Solved – MCMC and approximate inference for Gaussian processes

bayesiangaussian processinferencemarkov-chain-montecarlo

I am reading a paper that is doing approximate inference over GP models. The idea is that when the likelihood is non-Gaussian than the inference of the posterior is not tractable and we need to use approximate inference schemes to compute the posterior distribution.

There is one bit in the paper that I do not follow. The author says:

In order to benefit from the advantages of MCMC it is necessary to
develop efficient sampling strategies. This has proved to be particularly
difficult in many GP applications that involve the estimation of a smooth
latent function. Given that the latent function is represented by a
discrete set of values, the posterior distribution over these function
values can be highly correlated. The more discrete values used to
represent the function, the worse the problem of high correlation becomes.

Perhaps this is very naive but why does the discreteness of the function increase the correlation?

Best Answer

The key word here is "smooth". Let's take a simple case where the values are on $[0,1]$ and we want to estimate a random function $f(x)$ with $x \in [0,1]$. If $f$ is differentiable, then the covariance function $k(x_t,x_s)$ will be differentiable in each argument. This is true whether the process is Gaussian or not, just as long as it has a finite covariance function.

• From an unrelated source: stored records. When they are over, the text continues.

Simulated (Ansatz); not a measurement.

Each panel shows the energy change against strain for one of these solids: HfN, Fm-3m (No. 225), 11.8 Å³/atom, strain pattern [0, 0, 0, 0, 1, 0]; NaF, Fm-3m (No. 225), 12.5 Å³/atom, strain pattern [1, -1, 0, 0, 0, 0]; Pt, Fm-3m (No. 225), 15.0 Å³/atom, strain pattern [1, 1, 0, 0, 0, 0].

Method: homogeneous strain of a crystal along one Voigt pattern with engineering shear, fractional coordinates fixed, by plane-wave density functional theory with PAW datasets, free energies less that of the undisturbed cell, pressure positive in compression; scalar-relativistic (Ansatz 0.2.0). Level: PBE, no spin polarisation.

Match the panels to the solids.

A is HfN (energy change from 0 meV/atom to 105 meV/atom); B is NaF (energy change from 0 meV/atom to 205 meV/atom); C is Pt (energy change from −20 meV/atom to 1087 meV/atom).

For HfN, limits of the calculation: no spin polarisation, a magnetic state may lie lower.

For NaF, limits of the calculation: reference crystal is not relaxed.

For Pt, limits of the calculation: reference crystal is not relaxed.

When I sample more values on the interval, I get values that are closer together and this means that $f(x_{t+\epsilon})$ is almost a linear function of $f(x_t)$, and the covariance function at $x_{t+\epsilon}$ is almost a linear function of the covariance function at $x_t$. This means that the discrete covariance matrix of the sampled values will be almost singular.

All of this applies to Gaussian processes just as much as non-Gaussian processes.

Perhaps another way to look at this would be to observe that when you have a smooth function, sampling from the $x$ values has diminishing returns beyond a certain point. You get more values, but you don't get more information, since you are already well placed to estimate $f(x)$. This is the downside to all those neat convergence theorems that we learn in second year Calculus.